Words: Elliott Hughes | Photography: Alfa Romeo
Anonima Lombarda Fabbrica Automobili, or A.L.F.A, was founded on June 24, 1910 and is now one of the most famous and evocative car manufacturers on the planet: Alfa Romeo.
That makes it almost exactly 111 years since the Italian company was formed – and Alfa held four days of celebrations at the Museo Storico Alfa Romeo, in honour of its storied history.
An early and consistent feature of Alfa’s heritage is the colour red. Rosso Corsa (racing red) became the national racing colour of Italy in 1907, after Italian aristocrat Prince Scipione Borghese won that year’s Peking to Paris race. Italy adopted the red livery of Borghese’s Italo and has used it ever since.

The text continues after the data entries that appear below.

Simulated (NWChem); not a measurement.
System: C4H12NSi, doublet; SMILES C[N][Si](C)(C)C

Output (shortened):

In recognition of this, Alfa Romeo organised a temporary exhibition displaying cars throughout its history wearing a palette of reds. The dress code? If you hadn’t guessed, that’s red, too.
Another feature of the weekend was two in-depth lectures, focusing on A.L.F.A’s first victory in 1911 and the development of the 4C sports car 100 years later. There were also guided tours of the Museo Storico, in which visitors had the opportunity to see “two floors of storerooms holding cars, engines, trophies, chassis and other artefacts not usually on public view”.
Alfa Romeo’s emphasis on its past is unsurprising; few car companies can hold a candle to the longevity, richness and vibrancy of its heritage. That said, in recent times the more cynical corners of the automotive press have accused Alfa of leveraging its venerable history to sell a narrow and outdated model line-up for years now.
Is such criticism justified? Over the past decade or so, it’s debatable at best, but there are signs that Alfa Romeo’s 111th year could finally be the annus mirabilis the company yearns for. Earlier this week, rumours swirled that the much-loved Alfa Romeo GTV would be revived after 16 years of dormancy as a retro-inspired coupé EV, in both two-door and four-door guises. There are also whispers that the Spider and Mito could be resurrected and sold alongside Alfa’s two upcoming SUVs: the Tonale and Brennero.
This news comes after the merger between previous owner Fiat Chrysler Automobiles and the French PSA group earlier this year to form Stellantis. Following this major shift in the automotive landscape, many questioned what it would mean for Alfa Romeo. In theory, the Milanese manufacturer should be equipped with more resources and investment than it has had access to lately.
There is evidence this is happening already; one of the most exciting events of Alfa Romeo’s birthday celebrations was the first handovers of its new flagship models: the Giulia GTA and GTAm. As the first Alfa in over a decade to wear the fabled GTA emblems, there is considerable excitement for the hottest new Giulias.
GTA stands for Gran Turismo Alleggerita (lightened grand tourer), which alludes to the 100kg Alfa’s engineers have managed to relieve from the car’s body. The Giulia GTA and GTAm both get the same Ferrari-derived 2.9-litre V6 found in the Quadrifoglio, albeit with a 30-40bhp increase. That means 0-62mph in just 3.9 seconds and a top speed of 191mph. To make sure the car handles as it should, Alfa Romeo enlisted its Formula 1 duo of Kimi Raikkonen and Antonio Giovinazzi to hone the dynamics.
Raikkonen and Giovinazzi were seen racing with special one-off 111th anniversary liveries for the recent Styrian Grand Prix in Austria, as they tried to add points to their tallies and continue Alfa’s proud tradition of GP racing. Sadly the team narrowly missed out on points, with Raikkonen finishing 11th and Giovinazzi in 15th.
Alfa Romeo’s CEO Jean- Philippe Imparato says the future of Alfa Romeo depends upon: “Quality, regularity of launches and product up to expectations.” It’s hard to disagree with that sentiment – and, judging by the recent celebrations and Alfa’s current intent, it looks like this just might be achieved.